Defusing the Debt Bomb
It can be done. Here's how.
Everyone seems to be pessimistic about America these days. In poll after poll, Americans worry about their future. Pundits, myself included, write despairingly about the monumental challenges we face. Academics plan seminars on America's decline.
So, perhaps more to cheer myself up than anything else, I decided to ask what it would take to fix the U.S. There is one problem that overshadows all else. Washington is taking on debt burdens that are huge and, as the baby boomers retire, look truly frightening. The Peterson Institute estimates that the U.S. government's programs for Social Security and health care are al-ready $43 trillion in the hole. To cover this, the government would have to eliminate virtually all other spending and/or jack up tax rates into the 70 percent range. Foreigners would almost certainly demand higher interest rates if they lent money to the United States. And if we raised interest rates, the economy would stagnate—making the debt burden even more onerous.
So, this problem looks unavoidable, but also insoluble. Remember, though, that America has a $14 trillion economy that was, until recently, growing quite fast. We can find ways to address even this challenge. Here are three simple proposals that would defuse the debt bomb, with money to spare:
First, adopt a value-added tax. More than 100 countries have some kind of a national sales tax. If America were to enact one tomorrow, at something like the average for industrial countries (18 percent), and drop income-tax rates to compensate somewhat, we could bring in hundreds of billions of dollars every year. To get a sense of the revenue potential, imagine if the United States were to adopt a VAT at the high end of the range—25 percent, similar to that of many Scandinavian countries whose economies have still grown as fast as America's over the last three decades. Such a tax, Leonard Burman calculates in the University of Virginia Tax Review, would bring in enough money to balance the federal budget, pay for health-care expansion, eliminate the income tax for all those earning less than $100,000 (90 percent of households), and cut the top tax rate to 25 percent. The tax would also restrain Americans from over--consuming and reward them for saving, the single most important long-term shift we need to encourage.

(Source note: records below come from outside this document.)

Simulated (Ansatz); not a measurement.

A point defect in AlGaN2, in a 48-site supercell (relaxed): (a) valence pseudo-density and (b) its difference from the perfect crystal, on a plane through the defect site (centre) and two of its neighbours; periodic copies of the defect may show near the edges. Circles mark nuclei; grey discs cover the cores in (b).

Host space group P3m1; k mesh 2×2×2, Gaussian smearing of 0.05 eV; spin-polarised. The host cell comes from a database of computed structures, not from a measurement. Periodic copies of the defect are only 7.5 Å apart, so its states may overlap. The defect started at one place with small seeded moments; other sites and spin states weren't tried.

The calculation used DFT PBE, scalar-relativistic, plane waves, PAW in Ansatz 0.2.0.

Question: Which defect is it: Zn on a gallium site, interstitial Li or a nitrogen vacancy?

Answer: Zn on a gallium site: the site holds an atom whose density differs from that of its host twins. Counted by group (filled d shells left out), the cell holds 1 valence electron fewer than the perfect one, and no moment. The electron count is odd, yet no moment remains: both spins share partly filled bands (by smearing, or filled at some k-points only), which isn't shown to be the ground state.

Second, end the massive, distorting subsidies for home-ownership, health care, and agriculture. These three subsidies together cost the federal government about $250 billion a year. All of them encourage behavior that is bad for the economy. The interest deduction on mortgage has encouraged the massive accumulation of debt that is at the heart of the current crisis. (No, it does not encourage homeownership. Neither Canada nor Britain has the subsidy, and both have slightly higher rates of home-owner-ship than we do.) Tax exemptions for employer-based health plans encourage overconsumption of health services—a point on which economists from both left and right agree. Agricultural subsidies, mostly handouts to large agribusinesses, are so egregious and market-distorting, one doesn't really know where to begin.
Finally, make sensible adjustments to entitlements. The most important fix is to tie benefits to rises in inflation, not wages, a seemingly technical matter, but one that could save the government hundreds of billions of dollars. Then raise the retirement age by a couple of years, and link it to life expectancy, which increases by three months every year. This is not impossible. Germany just raised its retirement age to 67. In fact, many European countries have fixed their pension systems so that they will be solvent for decades, even longer.
Each of these policies could be phased in so that the timing is right. They could be pared back, especially if other savings and reforms are enacted. (Currently, tax breaks and deductions cost the government $1.1 trillion a year.) But just these three fixes would place the United States on a firm fiscal footing, leaving it with ample resources to invest in research, education, infrastructure, alternative energy, and whatever else we want.
I know, I know—it's the politics that makes this look hard. I understand how impossible it is for Congress to impose even a little pain, despite general agreement that we are in a severe crisis. But as we sink, let's not pretend that our problems are insurmountable. The solutions are out there in plain sight.